Determine all graphs with characteristic polynomial $t^8-24t^6-64t^5-48t^4$.
Let $A$ be the adjacent matrix of the graph $G$.
Since $t^8-24t^6-64t^5-48t^4 = t^4(t-6)(t+2)^3$, $$\text{spec}(A) = \begin{pmatrix} 6 & 0 & -2 \\ 1 & 4 & 3 \end{pmatrix}.$$
Is there any way to determine $G$ by the spectrum of $A$?
The first obvious thing to notice is that the graph has 8 vertices as the characteristic polynomial is of degree 8.
Secondly, the graph has 24 edges due to the degree 6 term. To see this, suppose that $\pi$ is a permutation of $[8]$ which contributes to the $t^6$ term. Since the diagonal entries of $A-tI$ are all $-t$, $\pi=(ij)$ for some $i\neq j$. Then $\pi$ contributes a non-zero value iff $ij$ is an edge of the graph. Furthermore, all of these permutations have the same sign, so you know there's no cancellation. Hence, $G$ must have 24 edges.
We can do a similar analysis for the $t^5$ term. If $\pi$ is a permutation that contributes to this term, then it has exactly $5$ fixed points, so $\pi=(ijk)$ for some $i\neq j\neq k$. By similar reasoning as above, we know that $G$ has 32 triangles (32 instead of 64 since each triangle is counted twice).
Next, for the $t^4$ term. A permutation contributing here either has the form $(ij)(k\ell)$ or $(ijk\ell)$. The $(ijk\ell)$ terms count copies of $C_4$ (again, each one is counted twice) and the $(ij)(k\ell)$ terms count pairs of disjoint edges (each pair is only counted once here). The caveat here is that these permutations have opposite signs, so you need to take that into account.
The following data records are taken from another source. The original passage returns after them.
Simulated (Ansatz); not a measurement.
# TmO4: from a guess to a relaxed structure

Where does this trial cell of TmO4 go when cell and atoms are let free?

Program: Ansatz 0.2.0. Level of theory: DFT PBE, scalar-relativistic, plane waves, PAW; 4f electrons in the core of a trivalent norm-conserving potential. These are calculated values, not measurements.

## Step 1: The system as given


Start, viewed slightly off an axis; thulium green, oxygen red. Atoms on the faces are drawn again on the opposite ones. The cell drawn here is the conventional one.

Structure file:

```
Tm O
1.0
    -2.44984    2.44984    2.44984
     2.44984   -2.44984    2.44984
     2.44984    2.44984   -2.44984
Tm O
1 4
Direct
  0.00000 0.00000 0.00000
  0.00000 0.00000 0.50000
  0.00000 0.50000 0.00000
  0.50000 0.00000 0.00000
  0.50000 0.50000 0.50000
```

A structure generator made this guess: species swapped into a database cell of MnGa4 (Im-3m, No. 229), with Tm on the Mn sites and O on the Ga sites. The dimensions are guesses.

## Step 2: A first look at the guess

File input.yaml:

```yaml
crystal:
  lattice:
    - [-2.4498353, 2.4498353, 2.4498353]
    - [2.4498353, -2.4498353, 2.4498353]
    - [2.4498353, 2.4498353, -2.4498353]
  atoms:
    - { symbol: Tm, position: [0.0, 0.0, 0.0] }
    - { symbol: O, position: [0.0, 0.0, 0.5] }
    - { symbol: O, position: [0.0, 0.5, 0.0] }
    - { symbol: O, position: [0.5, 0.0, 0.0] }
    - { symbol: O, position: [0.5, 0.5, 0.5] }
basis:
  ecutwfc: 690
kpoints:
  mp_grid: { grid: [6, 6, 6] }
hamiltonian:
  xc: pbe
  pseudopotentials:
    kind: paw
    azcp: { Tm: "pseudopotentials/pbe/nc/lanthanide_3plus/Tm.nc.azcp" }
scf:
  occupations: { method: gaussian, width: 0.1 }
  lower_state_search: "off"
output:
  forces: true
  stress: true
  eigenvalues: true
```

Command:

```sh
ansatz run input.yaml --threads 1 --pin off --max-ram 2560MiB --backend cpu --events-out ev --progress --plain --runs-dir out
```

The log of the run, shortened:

Continuing in this fashion, you can get a relations between various other cycle types.
I know this doesn't completely answer your question, but maybe you can get enough information so that an exhaustive search with naughty won't take too long.
Edit: After I wrote this, I realized that the fact that the graph has 24 edges restricts things a lot as a graph on 8 vertices has at most 28 edges. My guess is that the graph must be the complement of a perfect matching since this graph also has the correct number of triangles.